Equality operator overloads: Is (x!=y) == (!(x==y))?
Does the C++ standard guarantee that
(x!=y)
always has the same truth value as!(x==y)
?
No it doesn't. Absolutely nothing stops me from writing:
struct Broken {
bool operator==(const Broken& ) const { return true; }
bool operator!=(const Broken& ) const { return true; }
};
Broken x, y;
That is perfectly well-formed code. Semantically, it's broken (as the name might suggest), but there's certainly nothing wrong from it from a pure C++ code functionality perspective.
The standard also clearly indicates this is okay in [over.oper]/7:
The identities among certain predefined operators applied to basic types (for example,
++a ≡ a+=1
) need not hold for operator functions. Some predefined operators, such as+=
, require an operand to be an lvalue when applied to basic types; this is not required by operator functions.
In the same vein, nothing in the C++ standard guarantees that operator<
actually implements a valid Ordering (or that x<y <==> !(x>=y)

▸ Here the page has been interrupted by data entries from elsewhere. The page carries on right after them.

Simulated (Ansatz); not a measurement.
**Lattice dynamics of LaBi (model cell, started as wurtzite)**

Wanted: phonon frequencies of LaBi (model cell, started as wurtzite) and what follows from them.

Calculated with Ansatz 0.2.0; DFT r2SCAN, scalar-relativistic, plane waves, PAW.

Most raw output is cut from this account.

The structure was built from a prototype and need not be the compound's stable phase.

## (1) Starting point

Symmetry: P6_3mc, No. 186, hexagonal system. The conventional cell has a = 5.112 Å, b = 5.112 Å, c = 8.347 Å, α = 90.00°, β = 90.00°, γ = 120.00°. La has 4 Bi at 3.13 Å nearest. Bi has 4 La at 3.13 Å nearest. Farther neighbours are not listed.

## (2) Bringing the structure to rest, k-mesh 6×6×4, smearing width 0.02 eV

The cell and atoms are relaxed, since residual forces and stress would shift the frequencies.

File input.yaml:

, etc.). Some standard library implementations will actually add instrumentation to attempt to debug this for you in the ordered containers, but that is just a quality of implementation issue and not a standards-compliant-based decision.
Library solutions like Boost.Operators exist to at least make this a little easier on the programmer's side:
struct Fixed : equality_comparable<Fixed> {
bool operator==(const Fixed&) const;
// a consistent operator!= is provided for you
};
In C++14, Fixed
is no longer an aggregate with the base class. However, in C++17 it's an aggregate again (by way of P0017).
With the adoption of P1185 for C++20, the library solution has effectively becomes a language solution - you just have to write this:
struct Fixed {
bool operator==(Fixed const&) const;
};
bool ne(Fixed const& x, Fixed const& y) {
return x != y;
}
The body of ne()
becomes a valid expression that evaluates as !x.operator==(y)
-- so you don't have to worry about keeping the two comparison in line nor rely on a library solution to help out.
In general, I don't think you can rely on it, because it doesn't always make sense for operator ==
and operator!=
to always correspond, so I don't see how the standard could ever require it.
For example, consider the built-in floating point types, like doubles, for which NaNs always compare false, so operator== and operator!= can both return false at the same time. (Edit: Oops, this is wrong; see hvd's comment.)
As a result, if I'm writing a new class with floating point semantics (maybe a really_long_double), I have to implement the same behaviour to be consistent with the primitive types, so my operator==
would have to behave the same and compare two NaNs as false, even though operator!=
also compares them as false.
This might crop up in other circumstances, too. For example, if I was writing a class to represent a database nullable value I might run into the same issue, because all comparisons to database NULL are false. I might choose to implement that logic in my C++ code to have the same semantics as the database.
In practice, though, for your use case, it might not be worth worrying about these edge cases. Just document that your function compares the objects using operator== (or operator !=)
and leave it at that.